How To Structure Data Science Teams for Scalable Growth

With the “unicorn” definition of the data scientist decomposing, businesses are beginning to scale up data science teams by hiring candidates with unique skill sets. The roles within these teams are becoming more apparent, and the technical skills needed are becoming more niche.

On the business skills side, positions such as analytic translators are beginning to serve as product managers. These individuals are armed with a practical understanding of AI capabilities, a solid business background, and an understanding of the company’s business drivers. This combination allows them to effectively act as a liaison between the business stakeholders and the data science team in order to prioritize projects and features by what addresses the business challenges. This central position enables the business and technical sides to align better.

On the IT skills side, the evolution of data engineers from batch ETL data processing to more API- and streaming-based applications has helped with the transition to supporting AI-enabled applications. The introduction of machine learning engineers has dramatically helped IT departments to understand the analytic products being built by the data science algorithm teams.
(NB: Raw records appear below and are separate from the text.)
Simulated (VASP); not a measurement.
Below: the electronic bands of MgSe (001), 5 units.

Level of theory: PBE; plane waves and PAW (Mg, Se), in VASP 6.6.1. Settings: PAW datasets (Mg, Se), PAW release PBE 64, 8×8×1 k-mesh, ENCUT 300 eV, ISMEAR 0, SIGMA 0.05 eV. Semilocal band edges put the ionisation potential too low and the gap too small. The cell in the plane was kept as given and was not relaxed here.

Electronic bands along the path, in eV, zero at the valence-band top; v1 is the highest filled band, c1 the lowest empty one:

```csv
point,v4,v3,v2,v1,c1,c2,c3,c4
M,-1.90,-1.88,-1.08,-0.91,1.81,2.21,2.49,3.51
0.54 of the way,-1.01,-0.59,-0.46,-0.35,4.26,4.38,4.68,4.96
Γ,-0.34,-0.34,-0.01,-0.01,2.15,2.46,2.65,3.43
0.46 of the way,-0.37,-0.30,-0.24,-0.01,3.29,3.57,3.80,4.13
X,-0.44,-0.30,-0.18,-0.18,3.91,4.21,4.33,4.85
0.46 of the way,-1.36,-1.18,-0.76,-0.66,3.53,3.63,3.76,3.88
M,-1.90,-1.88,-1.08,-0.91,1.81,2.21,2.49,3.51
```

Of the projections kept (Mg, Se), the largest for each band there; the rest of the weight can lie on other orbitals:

Successful data science teams typically take a blended approach. These teams encompass business, data science, and IT team members who can align goals, resources, and skill sets to execute data science projects successfully. Finding the talent necessary to build these teams is, of course, a challenge in its own right. But even when companies find the talent, scaling a data science team is far different than scaling other types of teams. Scaled incorrectly or sloppily, businesses will find themselves with operational inefficiencies and multiple misunderstandings.

Decide how to scale

One mistake companies make when scaling a data science team is hiring without organization. This leads to hiring overlapping skill sets and leaving gaps on the team. Businesses usually opt to scale by function or by expertise. The former relies on hiring by role, whether that candidate will work on the business intelligence team, IT side, or product side. The latter means hiring by knowledge and specialty. The CIO or CDO, whoever handles building out the data team, should always make sure information gaps are filled, meaning the IT, business, and data science teams work together with aligned interests. Once management decides how to scale, hiring can begin.

Ensure proper infrastructure

Data officers should examine the state of the company’s data infrastructure and review the IT infrastructure in place. It’s important to review items such as network compatibility (especially between legacy systems and newer software), extract-transform-load (ETL) process, documentation (or lack thereof) of processes and databases, etc. Does the infrastructure support data science projects? Is there a data lake? Will it run on-premises, in a public cloud, or using some hybrid approach? What is plan to support both batch and streaming use cases?  Will new hires be able to build and test models and move them into production? If not, what hinders that process? Scaling up a data science team without proper infrastructure will bottleneck the process, frustrate the team members, and result in immense production delays.

Assign clear roles and responsibilities

Failing to assign roles inside the data team causes confusion, and failing to assign external roles causes many big data projects to fail. Business teams will need to interact with the data science team; who is responsible for aligning business and data science teams? If the sales department has a request, who handles that? Who prioritizes work requests? Who executes them? And who sends reports? Who, ultimately, is responsible for the final product?

Especially when companies keep the IT, data, and business teams separate, questions like this cause delays in production. Of course, if a CDO arms the data science team with an IT and business support lead, then the confusion diminishes. Each member of the team must have an established role, and while that may shift, each person understands his or her responsibilities. And while it’s not necessarily the data science team’s responsibility, it’s crucial to establish a clear line between the IT and business teams and continuously review goals to set expectations on all ends.

Establish a standardized workflow and toolkit

Tool sprawl is a common problem among data scientists. Leaders must organize and standardize the tools and technologies that the team uses including deployment tools, programming languages, model serialization, code editors, etc. Each new hire should be onboarded with a standardized workflow, a set of coding standards, and a set of development tools.

The data science challenge

The challenge of scaling a data science team is one that will presumably linger for years to come since more companies are investing in big data. Research found that 78% of companies claim that big data has the potential to fundamentally change the way they do business in the upcoming one to three years, and 71% of companies believe big data will generate new revenue opportunities.

Data science team leaders should ensure proper infrastructure and organization before taking on many new hires. Furthermore, establishing a clear way of working will lessen confusion and lead to a more cohesive team.